The first lomo camera was developed by the Soviets in the 80s. After examining a robust and compact Japanese 35mm camera a director from a Arms/Optical factory decided to harness the technology and develop a Russian version for the public. The company - LOMO-PLC or Leningrad Optical Mechanical Amalgamation thus created the Lomo LC-A which had a fixed lens and took 35mm film.
A handful of Austrian students took a shine to the camera a decade later and popularized it due to its unique quality and refreshing style. It produced stylized dreamy imagery with vibrant and colour cast results that were often blurred. This charming and arty effect kept the camera's in circulation and soon Lomo societies were created to keep the word alive and celebrate the medium.
In the early 2000s Lomo shops first started making an appearance and by the end of the decade there is a huge online store with a range or different lomographic cameras. Now, years later there are even iphone apps that try and reproduce Lomo effect.
Okay so its a bit arty and a bit of a gimmick you say. Well in many respects your right it has a time and a place.
The particular model I bought isn't a still camera, it's a 35mm movie maker. It's part of Lomography's new available range which takes the style of the original and re-imagines it for moving image. It's essentially a small black box rather like some of the old Kodak brownie no.2 still cameras sold in the 1950s.

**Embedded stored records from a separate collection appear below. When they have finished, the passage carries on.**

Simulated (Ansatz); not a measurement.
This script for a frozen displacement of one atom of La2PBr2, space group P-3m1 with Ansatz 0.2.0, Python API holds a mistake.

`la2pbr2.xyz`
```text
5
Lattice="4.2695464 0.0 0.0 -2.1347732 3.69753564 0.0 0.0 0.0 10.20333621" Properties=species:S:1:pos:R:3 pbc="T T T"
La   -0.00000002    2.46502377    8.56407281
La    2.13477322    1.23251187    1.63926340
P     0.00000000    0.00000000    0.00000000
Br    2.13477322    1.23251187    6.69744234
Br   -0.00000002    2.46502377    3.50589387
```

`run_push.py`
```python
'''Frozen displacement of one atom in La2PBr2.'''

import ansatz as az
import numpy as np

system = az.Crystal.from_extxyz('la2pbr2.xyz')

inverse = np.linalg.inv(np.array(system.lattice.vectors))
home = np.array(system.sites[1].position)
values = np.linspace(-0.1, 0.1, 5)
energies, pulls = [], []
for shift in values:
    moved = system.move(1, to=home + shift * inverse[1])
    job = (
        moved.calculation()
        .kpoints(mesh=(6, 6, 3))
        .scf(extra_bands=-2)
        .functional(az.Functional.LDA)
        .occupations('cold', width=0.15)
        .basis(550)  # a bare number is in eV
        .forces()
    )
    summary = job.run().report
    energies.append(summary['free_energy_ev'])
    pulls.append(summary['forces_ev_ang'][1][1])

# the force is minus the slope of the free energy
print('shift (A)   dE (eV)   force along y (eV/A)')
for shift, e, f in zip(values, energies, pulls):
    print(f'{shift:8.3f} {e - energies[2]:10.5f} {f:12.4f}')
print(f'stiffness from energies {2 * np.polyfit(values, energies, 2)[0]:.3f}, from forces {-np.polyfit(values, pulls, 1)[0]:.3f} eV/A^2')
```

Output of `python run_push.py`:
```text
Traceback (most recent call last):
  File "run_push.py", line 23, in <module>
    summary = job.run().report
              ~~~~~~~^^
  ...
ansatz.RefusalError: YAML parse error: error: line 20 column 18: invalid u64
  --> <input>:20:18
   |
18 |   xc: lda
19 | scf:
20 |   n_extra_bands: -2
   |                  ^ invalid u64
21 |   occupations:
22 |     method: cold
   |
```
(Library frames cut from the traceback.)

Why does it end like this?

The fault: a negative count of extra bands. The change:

the Lomokino as it's called takes regular 35mm film roll which loads onto a film spool in the camera. It's black with a crank on the right hand side which operate the shutter and winds the film onward. It shoots at about 5 frames per second, so about 8 pictures per segment of film and 144 frames per 36 roll.
The camera settings aren't very dynamic but I say limitations allow for you to be creative yourself.
The shutter is 1/100 of a second so this will create a burred/movement effect if your quickly panned or in motion. There are 3 aperture settings- f/5.6, f/8 and f/11 for narrower depth of field. There obviously isn't a focusing ring because there isn't really a lens. It's more of a 25mm capture hole. So with focusing you simply push a button on the front of the camera which focus you up to 0.6m for close-ups.
Other features include a fold out viewfinder on top next to a hot shoe mount so you may attach a flash if needed. You have a volume indication meter on the left hand side so if you stop mid way through shooting you know roughly how many frames you have left to shoot. It isn't an exact representation rather just when the bar fills up with red you've pretty much run out of frames. The camera also comes with a standard 1/4 inch thread for use with a tripod.
Not everyone can get to a flat bed scanner, scan their film in and editing it together so they have provided a useful solution to this in the shape of the kinoscope. It looks like a mini SLR but the lens is actually a rubber eyecup so you may view your negative film in motion. You simply load your film into the back of the device and use the crank on the top to advance your mini-movie. I find this useful as I don't own a 35mm scanner plate or anything like that and I don't always want the hassle of going through that whole process each time I produce a roll of film.
-*Inside the box*-
The camera arrives packed away in the sturdy hard cardboard box nicely decorated with camera and Kinoscope both fully assembled and ready for use. Also inside the box are a mini flip-book and a booklet explaining the history and popularity of the Lomograph. The Flipbook consist of 380 pages. On all the right hand pages are image sequences and on the left instructions and specifications. on the last page there is a fold out diagram listing the part names of the camera. Adding the Kinoscope to your order will include the price by about 25 pound but it's definitely useful and you save money buying it in a bundle. I like the overall presentation of the box and the build quality. It stores the camera nicely and isn't the regular type of packaging that you want to store or chuck out.
Out of the box its a few short steps in order to use. First you load the film in the back. Wind the film on to the first frame and rotate the crank in order to work the shutter. It's boxy and isn't very ergonomic in it's bulky form. It can either gripped be on the left hand side or sat in the palm of your hand while cranking. It doesn't really have any significant weight to it so isn't cumbersome just square and awkward. you will shoot in-between 3-5 frame per second while using the crank. Top speed producing 5fps. This should produce 30-50 second segment of your 36 exp roll of film. You will need to be using film with an ISO of 100 on a small aperture if your out of a bright sunny day and a film with a ISO speed of 1600 indoors. Once your film is empty of shot and fully rewound then eject and develop.
I've order some lovely Fiji-Film Velvia to shoot with so I'm looking forward to those results. It nice to play around with this camera. In my case I'm looking for something specific for a film I'm making so it is a worthwhile testing period. I'm very happy with the camera. I like the images and I hope to get much enjoyment from using it.